The number of journalists and other media staff killed around the world declined in 2008 but remains high, while virtually all of those responsible continue to go unpunished, a media safety group said Wednesday.
So far this year 80 media professionals have been killed, compared to 173 each in all of both 2007 and 2006, said the director of the International News Safety Institute, Rodney Pinder, at the group`s annual meeting in Valencia.
`The numbers are indeed down from the last year`s but we should be reminded that we have not improved on our record from since before the bloody wars in Afghanistan and Iraq got underway,` he said.
In 1998 the Brussels-based group recorded the deaths of 69 reporters or media support staff.

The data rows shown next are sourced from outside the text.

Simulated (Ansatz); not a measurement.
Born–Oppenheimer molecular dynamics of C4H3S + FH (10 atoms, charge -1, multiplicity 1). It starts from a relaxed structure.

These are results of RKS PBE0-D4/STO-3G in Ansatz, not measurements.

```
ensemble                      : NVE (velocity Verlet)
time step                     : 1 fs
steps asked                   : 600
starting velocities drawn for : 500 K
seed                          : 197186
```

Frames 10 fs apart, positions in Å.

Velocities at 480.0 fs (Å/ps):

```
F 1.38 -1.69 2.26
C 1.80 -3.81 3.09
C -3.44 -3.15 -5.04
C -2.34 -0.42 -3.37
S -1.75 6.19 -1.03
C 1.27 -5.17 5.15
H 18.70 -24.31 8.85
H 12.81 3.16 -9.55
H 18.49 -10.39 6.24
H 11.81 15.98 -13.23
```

The weakening of the insurgency in Iraq, better security training and the increasing reluctance of journalists in risky regions like Latin America to tackle topics which could get them in trouble were cited for the decline in deaths this year.
`The murder of a journalist does not just get rid of a troublesome journalist, it also silences their colleagues,` said Pinder.
Nearly half of the media staff killed this year were shot dead, while 12 were blown up and three were beaten to death.
Of the cases where journalists were killed in action or murdered this year, there has been only one successful prosecution of the person responsible, the group said.
`There has been no progress whatsoever in dealing with the overriding problem of impunity,` it said in a report issued at the meeting.
Despite the improved security situation in Iraq, the country still recorded 15 deaths of reporters and other media staff this year, the most of any nation.
India, Pakistan and Georgia followed with five deaths each.
All five deaths in Georgia took place during the country`s five-day war with Russia in August, a toll which the group said `shows that despite the terrible losses in the Iraq war little progress has been made globally in the efforts to make war reporting less hazardous.`
The International News Safety Institute has trained 997 journalists and support staff in 17 countries, including Pakistan, Somalia and Kenya, since it was set up in 2003.
It is funded in part by contributions from the world`s major media outlets such as the BBC, CNN, Agence France-Presse, Reuters and The Associated Press.